Customer Experience

What is the most important information about your site? What few numbers will tell you whether everything is on an even keel? Clickthroughs, pageviews, and revenues, of course.

Clickthroughs tell you where people are coming from: advertising, affiliates, search engines, pay-per-click service and the like. Pageviews tell you what people are looking at. Revenues, of course, represent the bottom line, the goal, the moment of success whether that means buying, registering, downloading, calling for an appointment or whatever your particular conversion event might be. See what people did just before they bought, and figure out how to get more of them to do that. Then work the chain backwards from there.

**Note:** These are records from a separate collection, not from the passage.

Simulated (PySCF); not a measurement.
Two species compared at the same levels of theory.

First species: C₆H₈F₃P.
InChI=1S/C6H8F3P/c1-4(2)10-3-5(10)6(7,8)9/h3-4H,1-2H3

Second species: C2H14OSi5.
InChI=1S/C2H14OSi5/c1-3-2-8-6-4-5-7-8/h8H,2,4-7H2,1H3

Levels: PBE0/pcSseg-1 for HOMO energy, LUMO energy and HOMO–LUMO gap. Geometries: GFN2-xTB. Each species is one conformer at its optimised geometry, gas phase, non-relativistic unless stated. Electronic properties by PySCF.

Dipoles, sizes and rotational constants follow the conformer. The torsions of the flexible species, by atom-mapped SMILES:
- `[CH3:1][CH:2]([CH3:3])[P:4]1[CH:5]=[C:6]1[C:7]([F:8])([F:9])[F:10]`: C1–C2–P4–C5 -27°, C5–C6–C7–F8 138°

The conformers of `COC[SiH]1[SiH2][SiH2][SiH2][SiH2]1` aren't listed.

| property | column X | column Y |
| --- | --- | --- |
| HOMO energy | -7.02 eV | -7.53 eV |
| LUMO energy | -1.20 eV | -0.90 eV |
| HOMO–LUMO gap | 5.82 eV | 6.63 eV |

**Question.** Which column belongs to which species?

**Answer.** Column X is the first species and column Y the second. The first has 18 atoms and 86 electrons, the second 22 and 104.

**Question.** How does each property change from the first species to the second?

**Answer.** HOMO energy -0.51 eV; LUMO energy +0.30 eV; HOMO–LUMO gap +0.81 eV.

With the goal clearly defined, it is easier to measure the effectiveness of your site because you know what to look for. Conversion is defined in relation to the goal you've chosen. So measure prospect acquisition as the percentage of visitors who give you their details out of the total number of visitors to your Web site. Measure conversion on sales as the percentage of people buying a product against the total number of Web site visitors. Conversion on in-house cost saving is simply the number of people using the system as a percentage of the number of people supposed to be using the system. A good internal policy here will mean this is a 100% conversion rate. The number of people using the resources and systems you have put in place as a percentage of total visitors to the support Web pages can give you your customer service conversion.

So why measure conversion? Because it allows you to accurately measure the impact of changes you make by measuring the performance of your Web site before and after the change. With this valuable information, you can make adjustments accordingly.